O Level Revision : Integrated Science - Science in Industry - Metals

Iron and copper are widely used metals.  Iron and copper exist in the environment as iron ore and copper. In order to get pure iron and copper the ores must be smelted. The removal of impurities involves chemical reactions.  Iron has the following processes: extraction. Copper and iron can be combined with other metals to form alloys.  Metals can be coated to prevent rusting.


 Iron and copper

This unit deals with the occurrence and extraction of two important metals namely copper and iron.


Occurrence in Zimbabwe Iron mines in Zimbabwe

Iron can occur in two forms:

  1. a) haematite = iron (III) oxide                                        Red Cliff in Kwekwe
  2. b) iron pyrite = iron sulphide                                          Buchwa in Mberengwa


Iron is extracted using the blast furnace.

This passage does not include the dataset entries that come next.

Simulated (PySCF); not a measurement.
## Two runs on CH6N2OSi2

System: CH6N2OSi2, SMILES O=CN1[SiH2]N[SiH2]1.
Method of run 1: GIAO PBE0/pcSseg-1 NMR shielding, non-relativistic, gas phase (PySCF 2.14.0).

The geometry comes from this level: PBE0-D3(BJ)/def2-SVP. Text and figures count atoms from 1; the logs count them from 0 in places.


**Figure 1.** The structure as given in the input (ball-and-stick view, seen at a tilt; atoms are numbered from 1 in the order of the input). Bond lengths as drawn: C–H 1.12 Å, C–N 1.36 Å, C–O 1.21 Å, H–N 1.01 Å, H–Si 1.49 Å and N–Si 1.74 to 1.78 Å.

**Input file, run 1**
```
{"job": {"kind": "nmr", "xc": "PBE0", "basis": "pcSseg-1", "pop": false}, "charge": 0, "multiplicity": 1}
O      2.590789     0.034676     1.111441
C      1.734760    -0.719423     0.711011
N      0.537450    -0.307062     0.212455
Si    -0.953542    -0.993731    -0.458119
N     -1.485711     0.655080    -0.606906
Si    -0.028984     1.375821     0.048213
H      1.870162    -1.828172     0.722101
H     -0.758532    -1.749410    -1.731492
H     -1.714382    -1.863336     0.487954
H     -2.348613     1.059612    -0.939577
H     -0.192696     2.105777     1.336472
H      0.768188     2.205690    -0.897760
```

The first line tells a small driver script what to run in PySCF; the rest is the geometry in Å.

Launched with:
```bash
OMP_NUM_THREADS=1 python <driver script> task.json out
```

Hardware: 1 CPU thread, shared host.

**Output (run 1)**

a) Raw materials and their functions

  • Iron ore      -  source of iron.
  • Limestone  -  flux/removal of impurities.
  • Coke           -  fuel.
  • Hot air        -  source of oxygen.

b) Chemistry of the blast furnace

(i)   Lower down the furnace closer to tuyeres carbon from coke combines with oxygen from hot air to produce carbon dioxide.

Carbon (coke)    +     oxygen →  carbon dioxide

(ii)  Further up the furnace carbon dioxide is reduced to carbon monoxide by coke.

Carbon dioxide     +     carbon (coke)  → carbon monoxide


(iii) Carbon monoxide reduces iron oxide to iron carbon dioxide.


Iron (III)  oxide  +  carbon monoxide  → iron  +  carbon dioxide


This is called indirect reduction. Direct reduction: the carbon in coke can reduce iron oxide directly.


Iron (III) oxide  +  carbon → carbon monoxide  +  iron


(iv) Limestone is decomposed by heat to form calcium oxide and carbon dioxide. (heat)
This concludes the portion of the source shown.